While much of the country is still plagued by insurgent attacks, and a power struggle between Shia and Sunni Arab political factions threatens to push Iraq to civil war, Kurdistan is thriving, thanks to foreign investment and oil wealth. The Kurds are allocated 17 per cent of Iraq’s total oil export revenue, an enormous sum in a country with some of the world’s largest oil reserves. The semi-autonomous region is governed by the Kurdistan Regional Government, which claimed an eight per cent GDP growth rate last year, nearly topping that of China.
In just a few short years, the region has gone from war-torn and largely ignored by the international community to stable and economically prosperous. Even Canada has taken note. In March, a video of Prime Minister Stephen Harper appeared on local TV, wishing Kurds a happy New Year (it’s celebrated on the first day of spring); and in April, Canada’s ambassador to Iraq met with Kurdish officials to discuss co-operation.
Cranes dot the skylines of cities like Erbil and Sulaymaniyah; in Erbil, both the Hilton and Marriott chains are building new hotels, riding Kurdistan’s budding tourist wave. Because the mountainous region is rich in historical and archeological sites (the ancient citadel of Erbil, perched high above the city, is a major draw), both National Geographic and the New York Times ranked it among their top-rated places to visit last year. In the mountains north of Erbil, plans for a ski resort have been approved.
For most in Kurdistan, daily life is substantially better than when Saddam Hussein was in power. Western-styled malls carrying international brands like Levi’s or Mont Blanc are popular with urbanites, and there were long lines to view high-end Mercedes, Range Rovers and Jaguars at a recent auto show in Erbil. Yet this new-found prosperity comes at a time when long-standing feuds with Baghdad over land, identity, oil revenues and power-sharing are at an all-time high. With the region acting more independently as of late, these tensions are fuelling worries that a united Iraq cannot continue to exist.

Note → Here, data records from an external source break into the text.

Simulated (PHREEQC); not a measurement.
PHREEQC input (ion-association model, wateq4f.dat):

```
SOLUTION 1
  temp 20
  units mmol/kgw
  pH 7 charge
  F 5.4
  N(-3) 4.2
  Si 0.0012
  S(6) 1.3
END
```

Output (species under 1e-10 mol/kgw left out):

Kurdistan’s president (the region is politically autonomous, though it receives a portion of Iraq’s budget) warned leaders in Baghdad recently that Kurdistan would consider holding a referendum seeking independence if Iraq’s Shia-dominated government didn’t share power with minority Kurds and Sunnis by September. Not surprisingly, new discoveries of crude in the region are contributing to the deteriorating relationship.
Oil production in Kurdistan is rapidly increasing, yet Baghdad has blocked U.S. oil giant Exxon Mobil, for one, from bidding on new exploration rights—payback for planning work in Kurdistan without Baghdad’s consent. (Last October, Kurdish authorities inked a deal allowing Exxon Mobil to explore six areas in Kurdistan without the central government’s approval.) Meanwhile, Kurdish leaders are frustrated by long delays in a proposed law to clarify oil revenue sharing.
In April, Kurdistan’s president made his frustrations known—not just with the logjams and endless delays, but also with Baghdad’s creeping authoritarianism: “What threatens the unity of Iraq is dictatorship and authoritarian rule,” said President Massoud Barzani. “If Iraq heads toward a democratic state, then there will be no trouble. But if Iraq heads toward a dictatorial state, then we will not be able to live with dictatorship.”
For many Kurds, who are just beginning to recover from the pain they endured under the previous regime, including an Iraqi military campaign that killed 180,000 Kurds, the statement stopped short of what they really want: a separate Kurdistan. Despite frustrations with Baghdad, the Kurdish government is barrelling ahead, forging closer ties with the international community. Last year, the U.S. opened a consulate in Erbil, where offices representing 24 nations now operate. Kurdistan’s relationship with Turkey has never been easy—Turkish troops invaded Kurdistan as recently as last year—but Turkey is now Kurdistan’s largest trading partner. Last year, US$6-billion worth of goods was traded between the two neighbours.
The 2,000 foreign-owned companies working in Kurdistan—mainly energy and construction firms—include some Canadian firms, like Calgary’s Talisman Energy. Some of the generous incentives that have lured them to the region include low corporate tax rates and loans of up to US$2 million for foreign-owned small and medium enterprises.
“Any foreigner can own land where they set up their projects free of charge, and they are tax exempt for seven years, which may be extended for up to 15 years in some cases,” said Fathi al Mudaris, economic adviser to Kurdistan’s minister of trade and industry. And investment laws, he adds, allow foreigners to own “100 per cent of the shares,” meaning businesses avoid having to partner with a local firm.
Falah Mustafa Bakir, the Kurdish minister of foreign affairs, says Canada is among a number of countries with whom Kurdistan would like to establish closer relations—partly because they see Canada’s federal political system as a workable model, according to Bakir.
When asked to reflect on Kurdistan’s future regional role, and whether escalated tension between the U.S. and Iran, Kurdistan’s neighbour, would affect it, Bakir chooses his words carefully: “We hope we won’t be the battleground for settling scores. Our people have suffered enough. This is a part of Iraq,” he adds, “but this is a friendly region that considers itself closer to the international community.”